Radiative cooling: protecting ice from melting under sunlight

Researchers have developed a biodegradable film made of cellulose acetate which, thanks to its radiative cooling properties, effectively protects ice subjected to solar radiation from melting, with possible applications for iced food and glaciers. 

Ice plays a significant role in many aspects of life, ranging from food preservation to ice sports and ecosystems, thereby providing incentive to protect ice from melting under solar radiation. Fundamentally, ice melts under sunlight due to the imbalance in energy flow from incoming sunlight and outgoing thermal radiation. 

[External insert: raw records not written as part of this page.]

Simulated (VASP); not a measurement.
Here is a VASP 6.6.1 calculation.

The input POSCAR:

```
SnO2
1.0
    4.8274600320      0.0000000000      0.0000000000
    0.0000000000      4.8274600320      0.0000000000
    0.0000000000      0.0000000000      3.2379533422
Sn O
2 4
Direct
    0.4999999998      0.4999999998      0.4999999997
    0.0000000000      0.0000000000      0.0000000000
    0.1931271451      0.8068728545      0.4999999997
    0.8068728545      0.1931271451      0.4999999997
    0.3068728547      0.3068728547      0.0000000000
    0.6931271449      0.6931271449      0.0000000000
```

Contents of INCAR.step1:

The bioengineering development in daytime radiative cooling offers an interesting strategy for balancing the energy flows. Scientists have used a range of materials and structures in these promising works, including multilayered or patterned photonic structures, porous poly film based on nanoparticles, cooling wood and super-white paints with solar reflectivity greater than 0.95. 

Radiative cooling can therefore balance the energy flows without energy consumption to sustainably protect ice. 

To preserve ice under sunlight, several stringent requirements must be met. For example, an increase of net radiation power from 70 to 110 Wm-2 can prevent ice or frozen food from melting without additional refrigeration. 

In a study published in Science Advances (1), a team of scientists presents a hierarchically designed radiative cooling film developed using abundant and biodegradable cellulose acetate (CA) molecules. The film uses connected nanofibers to form multiple pores of varying sizes to ideally scatter and reflect sunlight. 

They monitored the temperature evolution of iced food wrapped in different materials under natural outdoor sunlight. This results in longer preservation of iced food covered with the CA film below 0 degrees Celsius for 5.5 hours owing to optical properties of the packing materials. The material provided highly effective passive preservation with 98% integrity after 80 minutes of sunlight. 

Using climate model experiments, the scientists also showed how the CA film effectively protected ice systems such as glaciers at high latitudes. Its design and excellent radiative cooling capability made it possible to lower the surface temperature by 4°C at high latitudes.